Small parties hire law firms to challenge IEC over poll 'irregularities'

24 May 2019 - 11:54 By Nomahlubi Jordaan
Smaller parties have joined up to take on the IEC.
Smaller parties have joined up to take on the IEC.
Image: RAJESH JANTILAL / AFP

Twelve political parties that contested the general elections on May 8 will take legal action against the Electoral Commission (IEC) regarding "irregularities" in the process.

In a statement posted by the United Democratic Movement on its social media platforms, the parties said they had reached consensus to challenge the elections.

PODCAST: Smaller parties suspect fraud

"Immediate action is necessary to confront the IEC with the serious irregularities faced in these elections so that democracy is never again undermined in South Africa," the statement read.

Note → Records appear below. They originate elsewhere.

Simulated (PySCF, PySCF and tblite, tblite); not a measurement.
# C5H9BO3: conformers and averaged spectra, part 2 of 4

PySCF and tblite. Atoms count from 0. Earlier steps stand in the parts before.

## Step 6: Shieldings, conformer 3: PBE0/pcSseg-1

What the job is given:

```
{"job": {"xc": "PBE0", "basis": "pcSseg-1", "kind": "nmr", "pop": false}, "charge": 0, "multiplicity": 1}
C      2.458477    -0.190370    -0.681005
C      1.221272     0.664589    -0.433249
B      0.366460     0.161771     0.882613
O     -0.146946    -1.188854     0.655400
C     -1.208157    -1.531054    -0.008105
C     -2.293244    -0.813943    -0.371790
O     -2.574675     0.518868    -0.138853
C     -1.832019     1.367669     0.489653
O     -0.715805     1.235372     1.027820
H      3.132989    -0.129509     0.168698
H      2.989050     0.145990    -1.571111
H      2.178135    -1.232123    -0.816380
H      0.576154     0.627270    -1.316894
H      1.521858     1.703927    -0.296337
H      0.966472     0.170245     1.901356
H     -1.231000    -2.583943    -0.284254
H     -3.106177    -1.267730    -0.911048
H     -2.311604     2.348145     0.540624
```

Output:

The parties said they would not reveal the details of their action yet, "except by stating that in terms of the challenging parties' accepted advice it will be most problematic to refute certain already identified irregularities that materially affected the freedom and fairness of the 2019 elections".

The parties said they had appointed two law firms,

which had been "mandated by the challenging parties to release written press statements on their behalf".

None of the challenging parties would engage the media directly on the challenging parties' business, the parties said.

They include the United Democratic Party, African Democratic Change, Front National, African Content Movement, National People’s Front and Compatriots of South Africa.

After the elections, 35 small parties called for an internal audit of the results and acknowledgment by the international community that the elections were not free and fair.

"This election is not fair and transparent. The IEC has admitted in these PLC meetings that there have been irregularities and some people have been arrested already. We have been threatened by the IEC, they've brought in a judge and we are telling the same judge that we are not going to be intimidated," the ACM's Romeo Ramuada said at a media briefing two days after the elections.